Both Fastlane qualifying matches are watchable, like you’d expect, because again, the talent on this show is not even close the reason why it’s so bad right now. Nothing creative, though, as (1) both Ziggler and Corbin win, making the match a fatal five-way and fulfilling the destiny of that early match announcement leak (with Ziggler replacing Nakamura), and (2) Sami and Kevin don’t interfere in each other’s matches, because Shane said a thing and that thing matters. It is what it is, man. Smackdown devoted about 35 minutes of their show to a heel vs. heel match ending when two heels attack, setting up two separate heel vs. heel matches. And now Shane McMahon’s good friend AJ Styles is defending the championship against four heels at Fastlane.

And while I’m thinking about it, does anyone else think it was weird that Asuka and Shinsuke Nakamura won Royal Rumble matches, but neither of them were on their brand’s shows this week? I mean, at least Asuka got a video package.

Also There Was This Match

65% Heel babyface Charlotte Flair takes on 65% heel Sarah Logan, as Flair continues her month-long quest to destroy the Riott Squad for beating her up that one time. Do the Riott Squad have any announced goals, really? I know everyone’s kind of on the show to Make An Impact or whatever. Do they have to wait to find out what Absolution’s goals are?

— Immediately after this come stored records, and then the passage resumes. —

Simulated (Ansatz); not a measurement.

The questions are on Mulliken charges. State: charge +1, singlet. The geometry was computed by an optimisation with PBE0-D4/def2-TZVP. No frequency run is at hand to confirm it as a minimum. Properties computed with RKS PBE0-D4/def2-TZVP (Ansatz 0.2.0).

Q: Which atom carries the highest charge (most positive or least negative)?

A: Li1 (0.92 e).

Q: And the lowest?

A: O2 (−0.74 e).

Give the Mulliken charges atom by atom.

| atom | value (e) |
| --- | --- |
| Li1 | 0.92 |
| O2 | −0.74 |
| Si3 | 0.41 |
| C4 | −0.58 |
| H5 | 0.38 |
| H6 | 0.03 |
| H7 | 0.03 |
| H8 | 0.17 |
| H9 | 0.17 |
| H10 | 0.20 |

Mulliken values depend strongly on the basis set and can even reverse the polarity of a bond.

I’m not sure what happened to Sarah Logan between the Mae Young Classic and the Riott Squad, but I’m really not enjoying her work. I think that “lime game” promo gave her a lot of internalized bad will and right now she feels kinda like Sin Cara, where even if she’s doing well in the ring you’re still like, “lol, can’t wait to see Sin Cara mess up.” Her offense is “unorthodox” according to the announcers, but a lot of stuff like the tackle from behind just ends up looking awkward. I’d complain more about her SUPER blatant headstand sell of the Natural Selection with her arms folded in front of her to support her, but that’s become an established sell for cutters and such on the indies, so consider me Principal Skinner assuming the children are wrong on that one.

Like the men’s qualifiers, this was fine, if not extremely flat. It’s mostly filler to set up a six-woman tag for next week. These characters need motivations and goals, and we need to hear about them.

Best: Chad Gable Versus Pancakes

The lone highlight … sorry, I’m phrasing that wrong. The lone thing of note, I guess, worth mentioning on this week’s show is the continued wonderful awfulness of entitled dickhead Chad Gable, who interrupts Big E’s attempt at breaking a pancake-related world record by being all, UH, THE OLYMPICS? I kinda love that his character has become Kurt Angle if Angle hadn’t won the gold medal, but still thought he was hot shit for competing.

That said, the match itself wasn’t great. Not counting the two matches that didn’t happen, it might’ve actually been the least interesting match on the show. New Day’s pancake obsession is starting to be a little less funny and a little more Sonny Boy and WWE apparently has no idea what they wanna do with Gable and Benjamin, so they just keep setting them up to succeed and then knocking them down. They lose to New Day here in about five minutes because the referee missed a tag and cheated them, because everyone is about 65% heel.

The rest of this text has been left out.